DUBAI: Dubai’s Emaar Properties and state-owned developer Nakheel have put on hold plans to issue US dollar-denominated bonds, Emaar and sources familiar with the bond issues said, amid a real estate downturn and volatility in emerging markets.
Emaar told Reuters that it had put on hold a planned bond issue, blaming rising interest rates but did not elaborate. Nakheel declined to comment.
Three financial sources said the firms had planned dollar-denominated sukuk, or Islamic bonds, and would have had to pay a yield premium to attract enough investors due to concerns about Dubai’s property price slide and emerging market volatility.
Dubai property prices have fallen since a mid-2014 peak, hurt by a period of weak oil prices and muted sales, although the slide has not come close to the more than 50 percent plunge seen in 2009-2010, which pushed Dubai close to a debt default.
Residential prices fell 6 to 10 percent in 2018 and are expected to drop 5 to 10 percent more this year, according to Savills. The drop has hurt developer earnings.
Emaar, developer of Burj Khalifa, the world’s tallest building, reported a 29 percent fall in the third quarter last year, while Dubai’s second-largest listed developer DAMAC reported a 68 percent drop.

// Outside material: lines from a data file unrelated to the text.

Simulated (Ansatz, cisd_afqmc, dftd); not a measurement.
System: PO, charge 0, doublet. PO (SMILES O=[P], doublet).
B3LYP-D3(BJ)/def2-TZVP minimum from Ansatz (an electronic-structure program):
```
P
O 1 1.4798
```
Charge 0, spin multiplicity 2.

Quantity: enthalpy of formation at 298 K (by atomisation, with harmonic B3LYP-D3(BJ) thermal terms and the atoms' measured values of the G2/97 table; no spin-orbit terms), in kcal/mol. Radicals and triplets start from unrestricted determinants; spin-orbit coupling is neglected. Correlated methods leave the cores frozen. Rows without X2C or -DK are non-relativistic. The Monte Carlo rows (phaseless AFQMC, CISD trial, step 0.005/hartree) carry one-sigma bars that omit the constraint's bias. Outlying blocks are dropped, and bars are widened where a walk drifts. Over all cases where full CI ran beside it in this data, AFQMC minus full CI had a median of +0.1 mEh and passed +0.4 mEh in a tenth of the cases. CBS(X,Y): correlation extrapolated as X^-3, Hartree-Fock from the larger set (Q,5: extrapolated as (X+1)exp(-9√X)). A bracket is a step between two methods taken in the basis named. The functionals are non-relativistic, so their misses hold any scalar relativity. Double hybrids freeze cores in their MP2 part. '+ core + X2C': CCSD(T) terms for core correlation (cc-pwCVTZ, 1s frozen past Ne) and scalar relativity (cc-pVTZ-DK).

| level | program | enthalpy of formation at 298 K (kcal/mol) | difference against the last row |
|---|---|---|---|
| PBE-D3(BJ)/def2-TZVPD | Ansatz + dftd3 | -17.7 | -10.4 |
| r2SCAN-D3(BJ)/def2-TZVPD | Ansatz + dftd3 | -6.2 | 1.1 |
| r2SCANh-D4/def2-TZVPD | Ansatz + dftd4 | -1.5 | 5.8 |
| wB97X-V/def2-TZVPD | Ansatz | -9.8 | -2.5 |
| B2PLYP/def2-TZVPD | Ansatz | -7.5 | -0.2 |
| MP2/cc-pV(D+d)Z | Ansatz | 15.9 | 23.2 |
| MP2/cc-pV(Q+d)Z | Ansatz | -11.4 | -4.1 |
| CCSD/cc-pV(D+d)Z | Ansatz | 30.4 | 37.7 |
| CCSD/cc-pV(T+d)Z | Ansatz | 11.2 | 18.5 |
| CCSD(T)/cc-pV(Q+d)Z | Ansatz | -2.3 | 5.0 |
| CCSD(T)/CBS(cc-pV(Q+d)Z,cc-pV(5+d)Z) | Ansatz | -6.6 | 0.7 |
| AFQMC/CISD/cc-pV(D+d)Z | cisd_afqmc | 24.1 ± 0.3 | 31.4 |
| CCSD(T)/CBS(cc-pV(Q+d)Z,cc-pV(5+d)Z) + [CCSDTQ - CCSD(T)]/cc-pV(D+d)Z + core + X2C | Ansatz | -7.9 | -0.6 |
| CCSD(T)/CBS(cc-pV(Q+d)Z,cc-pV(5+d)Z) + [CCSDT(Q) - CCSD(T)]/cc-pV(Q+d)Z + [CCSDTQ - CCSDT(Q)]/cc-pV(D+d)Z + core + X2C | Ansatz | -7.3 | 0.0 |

The financial sources said Emaar and Nakheel hired banks a few months ago to issue Islamic bonds but shelved the plans.
An Emaar spokesperson said its decision to put its plan on hold was not linked to the property market performance.
“The bond was considered more than a year ago and was put on hold due to increasing interest rates. The decision was not based on market conditions,” the spokesperson said.
Dubai government owns a minority stake in Emaar.
Nakheel, developer of palm shaped islands off Dubai, was one of the worst hit by Dubai’s 2009-2010 real estate crash, forcing it into a massive debt restructuring. It has not issued public debt since it nearly defaulted in 2009.
The market downturn has put pressure on property companies’ existing bonds, which investors use as a parameter to establish the price of new debt sales from borrowers in the same sector.
In secondary debt markets, yields of bonds issued by Dubai developers have risen significantly over the past few months, underperforming corporate debt from other sectors.
DAMAC’s $500 million sukuk due in 2022 and $400 million Islamic paper due in 2023 saw their yields spike by over 200 bps and 150 bps, respectively, since early November.
BofA Merrill Lynch last week forecasted weaker booked sales and gross margin for DAMAC, saying it was likely to be pressured by the property market and upcoming debt and land payments.
DAMAC did not immediately respond to a request for comment.
Yields on a $600 million sukuk issued by private developer Meraas, due in 2022, have jumped by around 120 basis points in the same period. Meraas declined to comment on the move.